Works On Paper | 16th – 27th February

 

Works On Paper
16th – 27th February

Private view: 16th February, 6:00 – 8:30pm

Welcome to our first Works On Paper exhibition of 2022! Our focus is to give emerging artists a platform to share their work with our viewers in person as well as online. This exhibition will host artists from the UK and abroad. Our Works On Paper exhibitions is exacly what it says it is – we showecase artwork made with or on paper. This can include painting, drawing and even scultpture. Visit the gallery and our website to see the inventive ways our artists work in with this seemingly simple medium.

 

Open:
10am – 6pm Monday to Friday
12 – 6pm Sunday

 

ARTISTS

 

PHILLIP REFORD @redford.phil5

Philip studied at Brighton from 1960-66 (post grad Printmaking 1965-66). He retired full time lecturing Leeds  Metropolitan University 1997 after 30 years. He was an exhibition organiser at Leicester Society of Artists from 2012- 15 and a part time tutor for York Foundation 1977-2002. Although a Printmaking tutor painting has always been his central  practice which has formed and re-formed through time from non-figurative  imagery to figurative imagery. His interest in classical music and opera have resulted in artists books of which Redford has so far produced ten. His series of five hand printed ‘Wagner’ books are in the British Library collection.

CHLOÉ BITOUNE @c4p-draw

“I am a young Frenchwoman and have always loved art since I could hold a pencil in my hand and draw. I did 3 years in a Parisian art school. This is my very first exhibition and I am honored to do it in London.”

EMILIA ROSKOSZ @roskosz.arts

Emilia is a self-taught Polish artist, currently residing in the UK. She works mostly with dry media such as graphite pencils and charcoal with a penchant for darker surrealism and body horror.  In her home country, she displayed works in various small exhibitions from a young age. Upon her move to England to get her bachelors diploma in interior design, small exhibitions such as these have been put on hold. The last couple of years proved that university, work and life abroad is balanced enough so that she can reconnect with her hobbies and start stepping onto the new, wider, exciting British art scene.

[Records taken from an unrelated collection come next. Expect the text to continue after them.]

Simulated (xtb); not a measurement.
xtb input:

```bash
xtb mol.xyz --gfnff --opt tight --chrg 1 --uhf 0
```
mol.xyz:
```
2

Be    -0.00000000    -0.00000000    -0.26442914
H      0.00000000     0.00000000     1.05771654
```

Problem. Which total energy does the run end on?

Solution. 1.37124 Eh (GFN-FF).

“I don’t try to change the world, I just jab the problem with my pencil.
To stay positive in life I need a way to express my more pessimistic feelings in a productive way. I take inspiration from legends and mythology to comment on contemporary topics that feel important to me. My works are the result of the righteous anger of youth and the influence of folklore from the areas I call home- my native Poland and my new home, Cornwall. I mix Slavic mythology with Celtic traditions to create an emotional commentary on the environmental crisis, mental health, social inequality, and dystopian future of my generation. I reduce the colour palette of my works to the barest minimum so the light and shadow can point towards the symbols and tropes I evoke in my drawings in hopes someone can see what I saw when I created them.”

 

DOM BUNBURY @dbunburyart

British born London artist Dom Bunbury, 31, presents 13 eclectic pieces in his series “figures and sensuality” ranging from pencil, to pen and ink and even mixed media. Working with a strong interest in the female form he aims to create pieces that attract and excite the mind, done with varying techniques of style often reflective of his mood at the time of creation.

 

KATA VÉGH @kata.vegh

Kata Végh is a Hungarian graphic artist. She lives in Budapest. She likes mixing profane and sacred themes and uses a very ironic and humorous tone. Her characters are disconcertingly grotesque women and men, who openly undertake their fallibility and weaknesses. She likes illustrating literary works such as the Old Testament, the Revelation to John, mythological stories, as well as contemporary poems. Since 2012 she took part in several solo and group exhibitions in Hungary. In the last years, she writes prose too.

 

ANDREA MIRANDA @dandyandy_7

Andrea Isabel Miranda, who also goes by Andy, is an American artist with a Mexican heritage that found her artistic inspiration during her undergraduate illustration studies in England. It was during her time in Falmouth University where she began to feel a clear sense of spiritual creativity and liberty and is planning on continuing her artistic vision at Leeds Art University the Fall of 2022. Andy’s current artworks embody a saturated world of bold designs, striking interweaving patterns, and an all-around message of infinite love.  Her ongoing theme of self- love is vividly painted throughout all her pieces, primarily in her ongoing ‘Heart Series’ artworks. Andy is currently venturing into the theme of the ‘inner-child’ complex in her ‘Fruity Series’ pieces.

 

KELLY MCCALLUM @kelly_mccallum

Kelly McCallum earned her Bachelor of Fine Arts from Rhode Island School of Design (RISD) in 2001. One year later, she added a Bachelor of Science from the University of Massachusetts, graduating Cum Laude in Animal Science/Pre-Veterinarian studies. In 2003, she returned to RISD to focus on metalsmithing for a year. A move to London in 2004 saw her begin a Master of Arts at the Royal College of Art, which she concluded in 2006. Since finishing her education, McCallum’s works have been exhibited and are held in several private collections worldwide, including Canada, the United States, Germany, France, Portugal, Poland, Korea, and the United Kingdom.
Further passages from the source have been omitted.